Tom Lane [Mon, 22 Feb 2010 15:29:46 +0000 (15:29 +0000)]
Let's try forcing errno to zero before issuing fsync. The current buildfarm
results claiming EBADF seem improbable enough that I'm not convinced fsync
is really returning that --- could it be failing to set errno at all?
Tom Lane [Mon, 22 Feb 2010 15:26:14 +0000 (15:26 +0000)]
Adjust pg_fsync_writethrough so that it will set errno when failing
on a platform that doesn't support this operation. The former coding
would allow an unrelated errno to be reported, which would be quite
misleading. Not sure if this has anything to do with the current
buildfarm failures, but it's certainly bogus as-is.
Move documentation of all recovery.conf option to a new chapter.
They used to be scattered between the "backup and restore" and "streaming
replication" chapters.
Tom Lane [Sat, 20 Feb 2010 21:24:02 +0000 (21:24 +0000)]
Clean up handling of XactReadOnly and RecoveryInProgress checks.
Add some checks that seem logically necessary, in particular let's make
real sure that HS slave sessions cannot create temp tables. (If they did
they would think that temp tables belonging to the master's session with
the same BackendId were theirs. We *must* not allow myTempNamespace to
become set in a slave session.)
Change setval() and nextval() so that they are only allowed on temp sequences
in a read-only transaction. This seems consistent with what we allow for
table modifications in read-only transactions. Since an HS slave can't have a
temp sequence, this also provides a nicer cure for the setval PANIC reported
by Erik Rijkers.
Make the error messages more uniform, and have them mention the specific
command being complained of. This seems worth the trifling amount of extra
code, since people are likely to see such messages a lot more than before.
Tom Lane [Fri, 19 Feb 2010 21:49:10 +0000 (21:49 +0000)]
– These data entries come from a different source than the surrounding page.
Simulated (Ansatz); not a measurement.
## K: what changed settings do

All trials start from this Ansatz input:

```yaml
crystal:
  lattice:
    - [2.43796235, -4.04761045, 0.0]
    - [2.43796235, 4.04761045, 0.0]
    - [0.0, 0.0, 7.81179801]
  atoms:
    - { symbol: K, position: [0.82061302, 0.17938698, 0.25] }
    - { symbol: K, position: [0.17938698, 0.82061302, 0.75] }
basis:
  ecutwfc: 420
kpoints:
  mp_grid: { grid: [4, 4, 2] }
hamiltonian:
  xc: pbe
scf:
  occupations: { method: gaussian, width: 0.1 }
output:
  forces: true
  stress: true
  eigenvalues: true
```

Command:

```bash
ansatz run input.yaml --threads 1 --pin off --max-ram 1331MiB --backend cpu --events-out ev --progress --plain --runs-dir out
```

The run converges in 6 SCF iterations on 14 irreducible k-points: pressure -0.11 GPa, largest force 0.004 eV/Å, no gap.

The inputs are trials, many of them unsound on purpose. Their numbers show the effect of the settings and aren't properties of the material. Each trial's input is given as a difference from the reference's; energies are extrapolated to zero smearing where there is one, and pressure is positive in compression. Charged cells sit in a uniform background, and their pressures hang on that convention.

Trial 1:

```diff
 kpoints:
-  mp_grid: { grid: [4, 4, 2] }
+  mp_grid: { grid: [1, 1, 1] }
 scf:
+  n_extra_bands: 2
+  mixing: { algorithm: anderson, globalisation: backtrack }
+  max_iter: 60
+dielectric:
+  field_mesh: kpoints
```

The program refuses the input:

Reduce the rescan cost estimate for Materialize nodes to cpu_operator_cost per
tuple, instead of the former cpu_tuple_cost. It is sane to charge less than
cpu_tuple_cost because Materialize never does any qual-checking or projection,
so it's got less overhead than most plan node types. In particular, we want
to have the same charge here as is charged for readout in cost_sort. That
avoids the problem recently exhibited by Teodor wherein the planner prefers
a useless sort over a materialize step in a context where a lot of rescanning
will happen. The rescan costs should be just about the same for both node
types, so make their estimates the same.
Not back-patching because all of the current logic for rescan cost estimates
is new in 9.0. The old handling of rescans is sufficiently not-sane that
changing this in that structure is a bit pointless, and might indeed cause
regressions.
Don't use O_DIRECT when writing WAL files if archiving or streaming is
enabled. Bypassing the kernel cache is counter-productive in that case,
because the archiver/walsender process will read from the WAL file
soon after it's written, and if it's not cached the read will cause
a physical read, eating I/O bandwidth available on the WAL drive.
Also, walreceiver process does unaligned writes, so disable O_DIRECT
in walreceiver process for that reason too.
Itagaki Takahiro [Fri, 19 Feb 2010 01:04:03 +0000 (01:04 +0000)]
Fix STOP WAL LOCATION in backup history files no to return the next
segment of XLOG_BACKUP_END record even if the the record is placed
at a segment boundary. Furthermore the previous implementation could
return nonexistent segment file name when the boundary is in segments
that has "FE" suffix; We never use segments with "FF" suffix.
Backpatch to 8.0, where hot backup was introduced.
Tom Lane [Thu, 18 Feb 2010 23:50:06 +0000 (23:50 +0000)]
Volatile-ize all five places where we expect a PG_TRY block to restore
old memory context in plpython. Before only one of them was marked
volatile, but per report from Zdenek Kotala, some compilers do the
wrong thing here.
Tom Lane [Thu, 18 Feb 2010 22:43:31 +0000 (22:43 +0000)]
Provide some rather hokey ways for EXPLAIN to print FieldStore and assignment
ArrayRef expressions that are not in the immediate context of an INSERT or
UPDATE targetlist. Such cases never arise in stored rules, so ruleutils.c
hadn't tried to handle them. However, they do occur in the targetlists of
plans derived from such statements, and now that EXPLAIN VERBOSE tries to
print targetlists, we need some way to deal with the case.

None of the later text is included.